The government has begun a review of the Education Act and it is asking the most fundamental question of all - what is education for?
The 1989 legislation does not clearly state New Zealand's education goals, the review said.
The review has also proposed changes that will affect how the government intervenes in struggling schools, when children start school, and how many schools one board of trustees can govern.
But Principals Federation president Denise Torrey said deciding on the goals for education was the most critical part of the exercise.
"Without a purpose we don't know why we're doing things and we've got lots of initiatives that have been coming into New Zealand over the last few years that are never tested against the purpose of education."
The federation's members will meet next year to decide what they think the goals should be, Ms Torrey said.
Educational Institute president Louise Green said the education system should aim to remain world class.
"That's really, really important. And to do that it really needs to be inclusive of all children and their learning and also to be equitable and fair so that all kids get a really good chance."
Post Primary Teachers Association president Angela Roberts said the curriculum and other education documents already gave some idea of what New Zealand wanted from its education system.
"There's a lot of groundwork already been done. I don't think it hurts to have that conversation and re-check that's where we want to go, but we don't want it to be narrowed down to a very basic set of numbers," she said.
"Our kids are much more than numbers and we want to make sure it is broad and aspirational."

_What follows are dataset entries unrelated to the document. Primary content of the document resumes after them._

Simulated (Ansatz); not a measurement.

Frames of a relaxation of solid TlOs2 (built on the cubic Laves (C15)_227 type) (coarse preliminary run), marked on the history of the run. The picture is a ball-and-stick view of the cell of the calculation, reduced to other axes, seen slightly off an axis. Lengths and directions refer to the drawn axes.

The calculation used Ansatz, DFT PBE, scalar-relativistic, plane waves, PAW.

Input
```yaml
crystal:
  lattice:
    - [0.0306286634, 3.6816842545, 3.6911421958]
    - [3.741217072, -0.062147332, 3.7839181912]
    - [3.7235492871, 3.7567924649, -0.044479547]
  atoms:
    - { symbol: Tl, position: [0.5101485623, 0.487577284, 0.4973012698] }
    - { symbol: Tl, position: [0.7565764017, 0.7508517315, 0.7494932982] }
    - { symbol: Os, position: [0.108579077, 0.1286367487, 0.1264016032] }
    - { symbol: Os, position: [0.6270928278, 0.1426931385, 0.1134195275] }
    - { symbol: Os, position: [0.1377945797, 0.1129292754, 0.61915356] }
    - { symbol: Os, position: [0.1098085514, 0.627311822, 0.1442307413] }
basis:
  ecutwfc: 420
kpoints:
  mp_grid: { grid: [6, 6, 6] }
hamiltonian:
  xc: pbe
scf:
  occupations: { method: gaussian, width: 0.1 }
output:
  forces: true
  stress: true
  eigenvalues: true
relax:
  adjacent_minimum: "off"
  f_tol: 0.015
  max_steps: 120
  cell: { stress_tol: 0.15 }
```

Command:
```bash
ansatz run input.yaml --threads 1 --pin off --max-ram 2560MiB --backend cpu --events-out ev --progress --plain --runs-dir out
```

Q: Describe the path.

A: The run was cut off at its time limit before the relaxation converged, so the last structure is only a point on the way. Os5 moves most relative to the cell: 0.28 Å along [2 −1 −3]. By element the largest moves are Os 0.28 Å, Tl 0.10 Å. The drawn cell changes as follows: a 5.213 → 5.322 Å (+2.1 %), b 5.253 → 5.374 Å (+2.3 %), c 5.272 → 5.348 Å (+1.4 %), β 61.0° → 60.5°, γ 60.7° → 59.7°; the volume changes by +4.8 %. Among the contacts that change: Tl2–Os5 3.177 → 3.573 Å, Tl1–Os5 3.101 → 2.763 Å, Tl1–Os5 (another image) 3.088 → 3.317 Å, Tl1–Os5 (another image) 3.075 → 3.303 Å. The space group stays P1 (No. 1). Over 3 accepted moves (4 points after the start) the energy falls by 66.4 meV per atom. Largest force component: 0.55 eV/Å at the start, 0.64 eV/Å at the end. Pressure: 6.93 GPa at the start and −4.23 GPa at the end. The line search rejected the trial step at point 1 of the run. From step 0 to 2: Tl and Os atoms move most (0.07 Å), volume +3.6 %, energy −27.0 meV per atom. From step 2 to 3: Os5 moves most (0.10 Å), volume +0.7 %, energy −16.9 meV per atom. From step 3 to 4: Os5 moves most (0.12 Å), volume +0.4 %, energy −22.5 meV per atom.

As well as goals, the government also wants to set priorities for schools and early childhood centres.
Education Minister Hekia Parata has said that for schools those priorities would be focused on reading, writing and maths.
Ms Green said those skills were important, but they were not the whole picture.
"Reading, writing and maths are important, but actually education is bigger than that. Education is about equipping children for the future, for their future, and to be really satisfied and contributing citizens."
Ms Torrey said there was already a focus on reading, writing and maths and it was not working very well.
"Let's go back to a really good rich broad-based curriculum and make sure that our children are being taught some of those critical skills - creativity, thinking for themselves, what the employers call the 'soft skills'."
Submissions on the Education Act review close on 14 December.